Will Smith was interviewed recently about his new memoir, Will.

It caught our attention because he talks about childhood trauma. When he was around 9, he watched his father physically abuse his mother. It left a lasting impact on him. He struggled with considering his father a hero and a good person while hurting someone else he loved.  

“I was probably 9, and I watched my father beat up my mother. And I was too scared to do anything. And just on my young mind, it became imprinted. 

It’s like, what kind of kid stands there and lets somebody hit their mother and they don’t do anything, you know? And that became really the core trauma of my childhood that my personality and my persona became to form around, to be the opposite of that, you know? I was never going to be scared again. 

What was really difficult for me is my father’s my hero. My father’s the greatest person I’ve ever known, and that dichotomy breaks a young mind, you know? It’s like, how do you love somebody who did that? 

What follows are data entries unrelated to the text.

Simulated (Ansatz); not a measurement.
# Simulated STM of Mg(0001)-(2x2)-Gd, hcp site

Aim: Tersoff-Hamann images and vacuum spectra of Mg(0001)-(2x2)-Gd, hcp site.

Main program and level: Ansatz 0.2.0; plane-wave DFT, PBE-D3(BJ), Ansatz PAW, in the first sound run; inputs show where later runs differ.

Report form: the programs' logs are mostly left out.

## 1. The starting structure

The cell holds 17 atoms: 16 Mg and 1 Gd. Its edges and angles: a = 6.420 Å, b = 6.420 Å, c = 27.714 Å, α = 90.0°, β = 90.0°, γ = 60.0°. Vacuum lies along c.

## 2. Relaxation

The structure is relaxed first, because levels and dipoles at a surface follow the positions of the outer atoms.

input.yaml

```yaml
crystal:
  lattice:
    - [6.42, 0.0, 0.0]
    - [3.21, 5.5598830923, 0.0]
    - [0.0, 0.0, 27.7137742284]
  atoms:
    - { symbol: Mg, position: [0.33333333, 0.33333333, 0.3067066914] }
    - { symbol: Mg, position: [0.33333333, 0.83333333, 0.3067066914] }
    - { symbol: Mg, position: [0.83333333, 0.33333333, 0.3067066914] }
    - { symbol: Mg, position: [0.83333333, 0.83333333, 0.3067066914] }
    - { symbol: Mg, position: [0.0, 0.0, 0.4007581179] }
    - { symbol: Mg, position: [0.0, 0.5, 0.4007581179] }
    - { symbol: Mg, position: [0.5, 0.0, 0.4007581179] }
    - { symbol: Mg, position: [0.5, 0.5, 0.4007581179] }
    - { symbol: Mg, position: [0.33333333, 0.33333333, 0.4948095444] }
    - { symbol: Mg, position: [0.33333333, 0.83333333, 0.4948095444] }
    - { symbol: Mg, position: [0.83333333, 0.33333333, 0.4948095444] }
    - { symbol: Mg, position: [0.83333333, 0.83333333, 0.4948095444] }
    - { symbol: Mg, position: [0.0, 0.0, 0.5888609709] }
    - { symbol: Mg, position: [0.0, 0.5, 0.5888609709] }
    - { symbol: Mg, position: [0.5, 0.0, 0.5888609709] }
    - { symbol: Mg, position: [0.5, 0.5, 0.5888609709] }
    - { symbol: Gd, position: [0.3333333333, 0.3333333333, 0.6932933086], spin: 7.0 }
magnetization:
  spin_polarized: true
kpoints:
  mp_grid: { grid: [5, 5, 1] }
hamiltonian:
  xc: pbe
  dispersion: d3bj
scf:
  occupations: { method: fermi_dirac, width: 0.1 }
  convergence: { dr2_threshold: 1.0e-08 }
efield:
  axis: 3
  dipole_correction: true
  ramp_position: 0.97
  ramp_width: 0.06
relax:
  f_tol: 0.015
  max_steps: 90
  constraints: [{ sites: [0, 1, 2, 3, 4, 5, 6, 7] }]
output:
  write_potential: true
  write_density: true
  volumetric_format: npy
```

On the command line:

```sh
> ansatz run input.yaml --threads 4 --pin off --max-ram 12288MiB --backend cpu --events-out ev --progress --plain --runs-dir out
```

That really just became the central core of the wound that I was overcoming throughout my childhood, and then ultimately throughout my life.” 

This leads to one of the myths we discussed recently – intimate partner abuse only affects adults in the household. That’s not true.  

The majority of children in an abusive household will witness the abuse. Studies have shown children who experience intimate partner abuse with their parents exhibit depression, anxiety, learning difficulties, and more.   

They hear the violence and feel scared, too. Every child responds differently but some things are common. Infants may experience failure to thrive or have developmental delays. School children often suffer from depression, anxiety, and digestive illnesses. Teens might show struggles at school and feel responsible for their siblings and abused parent. 

Sometimes survivors stay because they don’t want their children to be homeless or the abuser has threatened to harm the children if they leave. Other times, parents are afraid children could be taken from their care if they expose the abuse.